Friendkeeping: A Field Guide to the People You Love, Hate, and Can’t Live Without

Image of Friendkeeping: A Field Guide to the People You Love, Hate, and Can't Live Without
Author(s): 
Release Date: 
October 25, 2012
Publisher/Imprint: 
Riverhead Hardcover
Pages: 
240
Reviewed by: 

“Friendkeeping is a Hallmark card of a book.”

Perhaps more than anything else, Friendkeeping, the chipper new study of the bonds that bind us by Julie Klam, reminds of the eternal gulf between the sexes. No book this year, save Fifty Shades of Grey, has seemed so clearly targeted for a female readership. No other book has made this reader feel as alien—as much of an apparently unfeeling and unaware lug—as this book has.

As here:

“Lasting friendships are a kind of miracle, but one that can’t be neglected. They need nurturing and thought, caring, and even a bit of preparation for the conflicts and challenges that arise. Friendship might be free, but it requires a real, solid investment. And you know, the occasional baked good never hurt.”

For those whose requirement for friendship involves political likemindedness and an appreciation of both “Honey Boo Boo” and The Walking Dead, the notion that friendship involves both miracles and baking seems daunting.

But that’s how our author sees it.

And she expresses her opinion in language combining an overweening romanticism and a dizzying sense of awe:

“One of the truly amazing things about a friendship is it’s something you and this person have created for yourselves together. You have to build it. You don’t get friends automatically like you do family members, and there is a good deal of work in these relationships of choice.”

Uh. Okay.

Perhaps it is just as simple as whether or not Friendkeeping and Julie Klam’s rather relentless way of stating and restating her thesis (“I’m a middle-aged person who uses the term ‘BFF’ without irony.”) again and again is your particular cup of tea.

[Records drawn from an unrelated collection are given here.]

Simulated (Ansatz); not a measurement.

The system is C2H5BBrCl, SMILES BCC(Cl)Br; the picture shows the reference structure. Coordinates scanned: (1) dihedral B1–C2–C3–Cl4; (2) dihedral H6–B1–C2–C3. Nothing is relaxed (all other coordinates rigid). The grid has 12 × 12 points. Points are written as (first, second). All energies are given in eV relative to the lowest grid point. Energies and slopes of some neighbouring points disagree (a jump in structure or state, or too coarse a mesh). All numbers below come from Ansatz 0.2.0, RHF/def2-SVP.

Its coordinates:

Therefore, I offer this brief passage as something of a litmus test:

“I had two near-death experiences in a single night because I answered the call of friendship. I wish I could say I had sacrificed myself for a friend in the trenches of Verdun, but I was just in a rock club with my old college friend Katie. She had a crush on a hardcore punk singer and made me go to his shows with her. Never has there been a more reluctant denizen of the mosh pit. I believe I was the only one in there yelling, ‘Ow! Quit it!’ Anyway, I was standing in the pit when a shirtless guy landed on my head. Near-death experience number one was that he almost flattened me. Near-death experience number two was his sweaty chest touched my face and I’m pretty sure he was the last known carrier of bubonic plague.”

Those who find humor in the above—and especially those who feel that the humor is mixed with more than a dollop of sage testimony as to the nature of human bonding at its finest—will find much to admire in Friendkeeping. They should, but all means, stop reading this assessment here and now.

The rest of us will, upon finding this paragraph opening Chapter 9: The Call of Duty, know in our hearts that there is Just. No. Hope.

Friendkeeping is a Hallmark card of a book: “My friends are the comfort food of my life and they help me get through the day. I hope I do the same for them.”

A book that is at once a celebration of the unselfish behaviors inherent in friendship and one of the most ponderously self-congratulatory screeds (“Like the story of how I was born, I never tire of hearing how I became friends with somebody.”) ever to find its way into print.

Indeed, for those of us who believe that friendship, like shit, happens, will find Friendkeeping is less to be read than it is to be endured. And that this is due, in no small part, to Ms. Klam’s tendency to over-share.

This is largely due to the fact that the friends who are “kept,” as the title promises, are her own.

Thus, we are introduced to Patty and Barbara and Rebecca and Molly and Vesna and Mae, and Ann and Laura (who do a radio show with our author) and, especially, to BFF Jancee, who looms large in these pages. We also meet occasional (gay) male friends, most notably Jay, and occasional frenemies like Veronique (“She looked like a model and had the brains of a physicist.”)

But the author is not contented, despite her title, to stick with friends, but also includes family: her father and her older brothers, Matt and Brian, and her strange, bewildering mother, whose chief character flaw is that she has never felt the need for close female friends of her own:

“I grew up insanely frustrated by my mother’s lack of a best friend.”

We learn at some length that the mother had an apparently unnatural bond with her sisters, who she considered her best friends, something that the author, in her insane frustration, refuses to acknowledge.

And then there’s Violet.

Violet is Ms. Klam’s precocious, lovely young daughter. And I get that the author feels a deep and abiding love for her child. I applaud it, in fact. But the many pages of the book dedicated to the child and her new generation of friendships of her own impact the reader in a manner not unlike that experienced when an acquaintance traps him in a corner at a cocktail party or neighborhood gathering and attempts to force him to look at all the family pictures that have been stored on their iPhone.

I mean, come on:

“When Violet was born I was quite obsessed with what was going to happen with the belly button. Books said the belly button fell off, and for some reason the thought of that was disturbing to me. I’d never heard that before, and I worried that other things would fall off, too.”

Ms. Klam seems thoroughly convinced that her readers are captivated by her belly button fears, as well as in the difficulties she faced (preeclampsia, if you must know) while pregnant, of her gym habits and her work history (she once worked for David Letterman and wrote for O magazine).

But it’s all a bit too high maintenance. I’d rather be watching “Honey Boo Boo.”